Let’s take a look at the top three strategies used to deliver value.  If you are an alumnus of Category Management “U”, an attendee of any of our webinar series, a client or a reader of this blog, you will quickly agree that the basic premise of that question is flawed because it uses the definition of value as defined by Procurement and NOT the stakeholders!  This is why we are always and will continue to run into resistance.  This is why we will always remain being known as chasing the last nickel from the supplier and not really adding any value.  Consolidating spend, increasing competition and my all-time favorite – reducing transaction costs- are not tied to what our stakeholders define as value

The second observation is that supplier collaboration has decreased  as a preferred strategy to deliver value.  Nothing could be further from the truth because supplier collaboration is in fact a best Next Practice and has empirically been shown to have significant value for corporations.  It is in fact the largest untapped source of value available – if you know how to get at it.  This is why we have even changed the term Supplier Relationship Management to Optimization.  This particular data point was quite disheartening as it points to a slight regression on this issue and our hope was that in fact this percentage would increase.

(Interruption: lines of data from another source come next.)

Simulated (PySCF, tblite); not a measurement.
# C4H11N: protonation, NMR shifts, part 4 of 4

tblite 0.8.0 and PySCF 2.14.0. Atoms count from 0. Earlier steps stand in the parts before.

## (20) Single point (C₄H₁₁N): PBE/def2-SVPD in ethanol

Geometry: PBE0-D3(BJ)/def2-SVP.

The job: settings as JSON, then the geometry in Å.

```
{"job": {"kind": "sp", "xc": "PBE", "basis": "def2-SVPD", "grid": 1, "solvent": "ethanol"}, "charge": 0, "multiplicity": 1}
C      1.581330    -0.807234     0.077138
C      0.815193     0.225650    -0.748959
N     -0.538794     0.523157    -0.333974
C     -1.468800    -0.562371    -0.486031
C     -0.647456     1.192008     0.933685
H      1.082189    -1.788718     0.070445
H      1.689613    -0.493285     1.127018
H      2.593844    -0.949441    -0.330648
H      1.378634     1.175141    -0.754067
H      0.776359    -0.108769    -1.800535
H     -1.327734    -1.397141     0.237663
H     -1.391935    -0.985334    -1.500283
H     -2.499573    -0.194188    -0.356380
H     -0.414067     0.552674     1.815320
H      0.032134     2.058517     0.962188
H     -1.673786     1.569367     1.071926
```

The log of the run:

Perhaps it’s not that surprising since other potential value generating strategies also suffered a similar fate – Specification Improvement, Business Partnering etc.  What is surprising is that given the increasing utilization of RPA, AI, Blockchain etc., more and more procurement leaders are not desperately trying to change the definition of value and a drastic change in their strategies.  I don’t want to antagonize anyone but it almost reminds me of the ostrich that buries it’s head in the sand.  And the reason I feel comfortable saying that is when I look at the third observation which says that only 25% of procurement leaders believe they are excellent business partners and contribute significant strategic value.  Let’s just let that number soak in a little – only 1 in 4!  And that number comes from a self-assessment – I wonder what that number would be if the stakeholders were asked that question about the same procurement organizations?

First is the shock that only 25% of us are business partners or adding any strategic value.  Second is the shock at the shock because all you have to do is to take a look at what strategies are depicted in the graph above as the ones we are following to deliver value.  You will quickly understand that our strategies are still very tactical and trying to deliver tactical goals (last nickel from the supplier).  That 25% number is probably generous given the graph above and that’s logical?

This particular graph was a dose of sobering reality that despite so many years of everyone talking about it and much proselytizing from us, we still may have a way to go to fundamentally change the way we think about our function.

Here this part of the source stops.